Human Capital & Careers

Study Shows Workers Sticking with Retirement Plans

Hewitt research — measuring shift away from equities — still shows that saving levels overall have only dipped to 7.8 percent from 8 percent.
Stephen TaubNovember 24, 2008

U.S. employees seem to be resisting the temptation to save less in their retirement accounts, a Hewitt Associates survey shows.

Savings rates have barely dropped, from 8 percent in 2007 to 7.8 percent in 2008, although there is a predictably aggressive shifting of assets from equities to more other investments. What’s more, just 4 percent of employees have terminated their 401(k) plan contributions altogether this year, according to the analysis by Hewitt, a global human resources consulting company.

So, how bad does the survey show 401(k) investors being hit? The analysis of 2.7 million U.S. employees measured the average 401(k) plan balance as falling 14 percent through 2008, to $68,000 from $79,000 in 2007. In the past two months alone, employees on average have lost nearly 18 percent of their 401(k) plan savings. Some have lost more than 30 percent.

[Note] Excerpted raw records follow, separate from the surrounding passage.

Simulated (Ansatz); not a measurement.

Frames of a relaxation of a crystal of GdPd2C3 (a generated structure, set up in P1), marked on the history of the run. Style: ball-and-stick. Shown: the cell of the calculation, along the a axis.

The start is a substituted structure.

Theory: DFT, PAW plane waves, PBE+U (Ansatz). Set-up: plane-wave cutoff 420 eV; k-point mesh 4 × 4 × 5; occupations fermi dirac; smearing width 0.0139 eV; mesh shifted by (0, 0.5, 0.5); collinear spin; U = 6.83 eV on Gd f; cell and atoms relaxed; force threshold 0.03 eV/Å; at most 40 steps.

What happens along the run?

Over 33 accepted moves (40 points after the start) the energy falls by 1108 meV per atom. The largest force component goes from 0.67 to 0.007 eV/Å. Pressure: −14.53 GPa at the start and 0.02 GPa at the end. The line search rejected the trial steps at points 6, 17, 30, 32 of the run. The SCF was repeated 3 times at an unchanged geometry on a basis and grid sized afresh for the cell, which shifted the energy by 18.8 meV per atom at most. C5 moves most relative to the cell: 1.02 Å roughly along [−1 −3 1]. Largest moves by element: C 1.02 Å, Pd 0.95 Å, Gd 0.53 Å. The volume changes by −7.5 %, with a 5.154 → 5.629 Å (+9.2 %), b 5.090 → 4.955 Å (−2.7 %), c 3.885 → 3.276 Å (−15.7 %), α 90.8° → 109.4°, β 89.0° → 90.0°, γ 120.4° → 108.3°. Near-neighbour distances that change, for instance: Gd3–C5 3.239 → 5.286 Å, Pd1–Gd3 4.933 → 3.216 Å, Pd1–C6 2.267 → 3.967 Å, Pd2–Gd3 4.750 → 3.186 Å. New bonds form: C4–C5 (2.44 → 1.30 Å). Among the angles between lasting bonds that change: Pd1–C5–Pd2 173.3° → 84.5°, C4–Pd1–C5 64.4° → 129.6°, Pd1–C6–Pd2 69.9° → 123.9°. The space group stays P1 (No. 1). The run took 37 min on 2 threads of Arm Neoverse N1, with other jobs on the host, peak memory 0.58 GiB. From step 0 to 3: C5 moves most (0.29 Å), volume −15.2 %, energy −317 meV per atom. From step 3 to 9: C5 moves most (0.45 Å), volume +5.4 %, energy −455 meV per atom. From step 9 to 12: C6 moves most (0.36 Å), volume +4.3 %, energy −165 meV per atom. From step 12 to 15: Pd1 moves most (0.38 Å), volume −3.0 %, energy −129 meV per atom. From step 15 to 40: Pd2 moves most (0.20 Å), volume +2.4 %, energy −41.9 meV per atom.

“401(k) plan balances are taking an obvious hit in the current market environment, but it’s encouraging to see that most employees are sticking to their long-term investment strategy and not making rash decisions that ultimately could derail their retirement goals,” says Pamela Hess, director of retirement research at Hewitt.

The amount of 401(k) assets held in equities has reached an all-time low: only 53.8 percent of assets on average, compared to 68.1 percent a year ago and down from its high of 74.2 percent in 2000. And while the number of employees making trades has risen slightly — 19.3 percent versus 18.7 percent in 2007 — the amount of 401(k) assets being transferred has been significantly higher. To date, 5.3 percent of employees’ 401(k) savings has been traded, compared to 3.5 percent in 2007. In October 2008 alone, 1.25 percent of employees’ 401(k) balances were traded, almost three times the historical average.

It does seem, however, that many individuals are shifting out of equities after they have fallen precipitously, thus locking in large losses. These savers are also not in position to benefit from a rebound, of course, whenever that time comes.

“In the vast majority of cases, employees who impulsively respond to the fluctuations of the market can dramatically reduce their overall retirement savings, as employees are unlikely to readjust their investment portfolio when the market makes a turn for the better,” says Hess. “Therefore, it’s important to keep in mind that retirement saving is a long-term strategy.”

Certainly, a growing number of employees are tapping into their 401(k) plans, according to the study. More than 6 percent of employees withdrew money from their 401(k) plans in 2008, up from 5.4 percent in 2007. The biggest reason: a 16 percent increase in hardship withdrawals. Hewitt points out that some firms in industries that have been especially hard-hit by the economy have been experiencing hardship withdrawals in excess of 10 percent of their population—nearly 9 times more than the average 401(k) plan.

Early withdrawals from IRAs and 401(k)s now are subject to a 10 percent early withdrawal penalty. Hardship withdrawals could surge if President-elect Barack Obama follows through on a campaign promise to permit penalty-free hardship withdrawals of 15 percent of the IRA or 401(k) account balance, up to $10,000, in 2008 and 2009. Of course, the withdrawals would still be subject to normal income taxes.

Interestingly, 401(k) loan activity has remained consistent, with 22 percent of employees currently having a loan outstanding, according to Hewitt.

“Because the credit crisis has made borrowing from financial institutions more difficult, we’re seeing more employees turn to their 401(k)s to get the money they need to help them get by,” explains Hess. “It’s unfortunate that employees are turning to hardship withdrawals instead of 401(k) plan loans, because hardship withdrawals are subject to penalties and additional income taxes that can dramatically and permanently erode employees’ future retirement dollars.

Hewitt also points out that workers are not allowed to contribute to their 401(k) plan for six months following the hardship withdrawal. Loans, on the other hand, enable employees to borrow money penalty-free and, more importantly, continue to make contributions to their 401(k).